The world’s leading publication for data science, AI, and ML professionals.

Saver journeys: momentum, deep engagement & dynamic segments

We take a second look at Jupiter's early data, segmenting users and trying to predict what moves someone from a low to high propensity…

Copyright Jupiter Savings. Creative Commons Attribution 4.0 International License.
Copyright Jupiter Savings. Creative Commons Attribution 4.0 International License.

Synthesis:

  • App engagement, saving momentum and rewards allow ~90% accuracy in predicting savers’ segment dynamics.
  • Savers resist easy classification, but focusing on their journeys, not their static points, leads to structure and meaning that can be acted on.
  • Unfounded priors about inherent user characteristics or "big data" may be unhelpful, especially when applying data science in early days.

Finding segments that are both robust and useful

In a previous article, we took a look at Jupiter’s data on triggering users to save more. In this one, we look at what we can tell about savers’ overall behaviour, or segmenting and Clustering, for Jupiter’s first ~1,000 savers.

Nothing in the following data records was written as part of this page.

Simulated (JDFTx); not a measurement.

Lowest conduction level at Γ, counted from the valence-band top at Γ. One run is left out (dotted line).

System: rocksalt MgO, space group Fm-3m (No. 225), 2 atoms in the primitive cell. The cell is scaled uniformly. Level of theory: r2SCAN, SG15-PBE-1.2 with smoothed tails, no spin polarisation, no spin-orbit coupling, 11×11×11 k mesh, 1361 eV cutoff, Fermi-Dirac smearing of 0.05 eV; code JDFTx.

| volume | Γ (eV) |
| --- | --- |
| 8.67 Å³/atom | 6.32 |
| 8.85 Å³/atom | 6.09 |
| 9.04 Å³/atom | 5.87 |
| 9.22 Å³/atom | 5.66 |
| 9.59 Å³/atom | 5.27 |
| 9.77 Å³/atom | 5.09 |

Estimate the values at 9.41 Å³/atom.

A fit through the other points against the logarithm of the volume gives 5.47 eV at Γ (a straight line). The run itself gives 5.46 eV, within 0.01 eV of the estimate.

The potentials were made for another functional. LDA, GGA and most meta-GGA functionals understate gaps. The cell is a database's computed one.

Step one is a traditional "RFM" segmentation – "recency" (how recent did someone save), "frequency" (how often did they save), and "monetary" (what’s their balance).

We divide all our savers into quartiles and then combine the labels, so "111" means "top quartile recency, top quartile frequency, top quartile monetary", and so on. Often when you do this, one or two segments will be dominant (111 if things are going well, 444 if you’re in trouble). Here’s our plot:

High heterogeneity in standard segmentation techniques
High heterogeneity in standard segmentation techniques

At least our biggest segment is 111, but that’s a lot of dispersion. We could group 111 and 112 as "frequent, high value", and then the 443 and 442 as "infrequent, low value", but at most that would catch ~30% of users.

Savers are not falling into nice buckets or a few personas

After this, we did a lot of wrangling. We added in behaviour data and ran a bunch of analyses (K-Means, HDBScan, t-SNE, etc). Most came up the same as RFM – lots of dispersion, no intuitive structure. Eventually, though, we combined two methods and started making progress:

(1) Applying principal component analysis (PCA) to find the primary source of variation in the streams of user events. We could explain a big chunk of the variance among users just by how often they opened the Jupiter app and engaged with "snippets" (in-app pieces of financial literacy), and how ** often they saved and redeemed a boost. Cross-correlations reinforced this finding. Engagement is a meaningful axis of variatio**n.

(2) Making one high-level division of savers into those that saved more than once a month and those saving once or less, merging in the event counts per user, and running a clustering algorithm (HDBScan) within each of those larger pools. That division allowed us to find a good fit with just 2–3 cluster points in each of the two pools, for five segments overall.

When joined back together and plotted against the log of balances, we had finally found our way to a clustering that represented both the high-dimensional behavioural data and showed a clear progression in value. The five segments emerged from the data, not our priors, so we couldn’t give them cute names, but we could start asking good questions about them.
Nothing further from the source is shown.